Saturday, May 10, 2014

TUTORIAL Conway Bead Beaded with Tetrahedrons and Prisms

I just posted my newest beaded bead pattern.   I'm calling it the Conway Bead.  I named after the great mathematician John Horton Conway in honor of his extensive work on symmetry, especially four dimensional polytopes, on which this piece is based. This particular design is taken from the 03-ambo polydodecahedron.  (Say that ten times fast!)  Alicia Boole Stott discovered this shape last century, along with a bunch of other 4D polytopes, built models of them in paper, and wrote about them.  I didn't bead the whole thing, just a small piece of it.
Although it might sound complicated from that introduction, the structure of this thing is actually quite elegant.  Once you get the hang of it, it's quite intuitive, and my tutorial is designed to give you that intuition.  It's beaded much like cubic right angle weave but with tetrahedrons and prisms instead of cubes.  This tutorial is designed for experienced beaders, and it includes charts like those found on my blog here. This tutorial assumes you already how to do cubic right angle weave and know how to connect two ends to make a continuous strip. If you don’t, check out the links here to learn how.

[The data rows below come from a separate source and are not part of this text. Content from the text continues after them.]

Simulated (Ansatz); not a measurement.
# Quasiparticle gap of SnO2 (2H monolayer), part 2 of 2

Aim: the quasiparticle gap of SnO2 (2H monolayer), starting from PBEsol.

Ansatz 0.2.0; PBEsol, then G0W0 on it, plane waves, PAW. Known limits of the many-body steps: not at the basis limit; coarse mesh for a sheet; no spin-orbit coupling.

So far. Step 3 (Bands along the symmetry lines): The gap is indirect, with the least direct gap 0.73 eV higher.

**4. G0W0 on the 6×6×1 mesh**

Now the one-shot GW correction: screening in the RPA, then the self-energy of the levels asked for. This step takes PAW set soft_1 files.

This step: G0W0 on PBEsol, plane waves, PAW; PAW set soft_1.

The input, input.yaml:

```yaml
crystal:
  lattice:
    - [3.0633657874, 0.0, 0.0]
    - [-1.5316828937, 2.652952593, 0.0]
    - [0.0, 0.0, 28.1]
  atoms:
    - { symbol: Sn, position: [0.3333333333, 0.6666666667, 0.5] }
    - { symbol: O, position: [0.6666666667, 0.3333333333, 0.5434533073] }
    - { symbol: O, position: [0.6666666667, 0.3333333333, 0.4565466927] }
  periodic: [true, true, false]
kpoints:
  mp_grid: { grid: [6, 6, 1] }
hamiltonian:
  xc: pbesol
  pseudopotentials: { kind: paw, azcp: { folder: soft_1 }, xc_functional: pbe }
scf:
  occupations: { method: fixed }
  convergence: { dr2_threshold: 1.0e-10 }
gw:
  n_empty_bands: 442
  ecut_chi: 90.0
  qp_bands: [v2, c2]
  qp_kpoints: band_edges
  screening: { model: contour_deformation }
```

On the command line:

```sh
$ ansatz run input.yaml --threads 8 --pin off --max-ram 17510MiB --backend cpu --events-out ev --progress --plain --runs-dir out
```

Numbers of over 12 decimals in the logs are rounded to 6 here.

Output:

You should also probably already know how to bead a dodecahedron or at least know what a dodecahedron is before trying this design.   This is a dodecahedron.
One of the things I like about this structure is that it has large holes that run through its center so you can easily string it on chain or cord.
Another thing I like about this beaded bead is that the underlying structure comes from something that is four dimensional.  If you were to try to build the whole structure with bugle beads, it wouldn't work because the angles don't actually match up precisely.  Even the little piece I beaded probably wouldn't work.  It's close, but not exact.  But because seed beads are short and bead weaves are flexible, you just have to be close.  So bead weaving makes it possible to build a little chunk of this 4D thing in 3D, thereby making the impossible just unlikely.  Thanks for looking.